Eventually they reached Hami but two weeks after they arrived the Public Security Bureau ordered them to leave. So they were forced to move even further west to Kashgar, where in September 1949 the Band had set up a preaching station at Shule.... They arrived in January 1950 to a chaotic situation. The gospel compound had been taken over by armed soldiers who claimed there had been a counter-revolutionary incident. Uncle Simon did not know what to make of it. But within a few days he was arrested and placed in prison.

     Every member of the Back to Jerusalem Band was sentenced to prison, for various lengths of time. The five top leaders were given extremely harsh sentences. Simon was the only one of the top leaders to see out his sentence alive. His wife was pregnant at the time of their arrest. Soon afterwards she suffered a miscarriage. In 1959 she died in the women’s prison but, cruelly, Simon wasn’t told about it until 1973.

     During the first few weeks and months in the Kashgar prison labor camp the guards tried to make Simon denounce his faith, but they soon learned this would not work. They ordered him to stop praying and beat him every time they found him doing so. He never stopped praying, but learned to do so in secret when nobody was watching.

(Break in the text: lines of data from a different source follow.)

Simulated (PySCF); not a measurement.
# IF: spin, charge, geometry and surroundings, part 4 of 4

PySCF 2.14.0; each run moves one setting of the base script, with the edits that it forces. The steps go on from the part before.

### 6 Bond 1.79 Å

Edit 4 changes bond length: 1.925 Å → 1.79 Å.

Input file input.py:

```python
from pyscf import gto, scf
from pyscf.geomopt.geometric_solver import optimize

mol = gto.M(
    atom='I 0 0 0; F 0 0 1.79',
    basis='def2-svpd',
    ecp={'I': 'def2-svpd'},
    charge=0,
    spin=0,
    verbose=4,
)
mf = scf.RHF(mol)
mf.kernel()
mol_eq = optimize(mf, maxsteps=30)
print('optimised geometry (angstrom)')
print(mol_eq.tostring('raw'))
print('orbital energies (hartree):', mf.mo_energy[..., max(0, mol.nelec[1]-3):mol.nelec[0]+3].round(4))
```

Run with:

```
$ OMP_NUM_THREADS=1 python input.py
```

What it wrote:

     All the prisoners were forced to work 14 hours per day, seven days per week. The food was meager and rancid, and the summer months were spent laboring in sweltering oppressive heat followed by harsh winters with the temperatures well below freezing. Simon Zhao became a living miracle of God’s sustaining power. Hundreds of fellow prisoners came to the coal mine, most of them physically stronger than Simon, only to die within a few months of their arrival.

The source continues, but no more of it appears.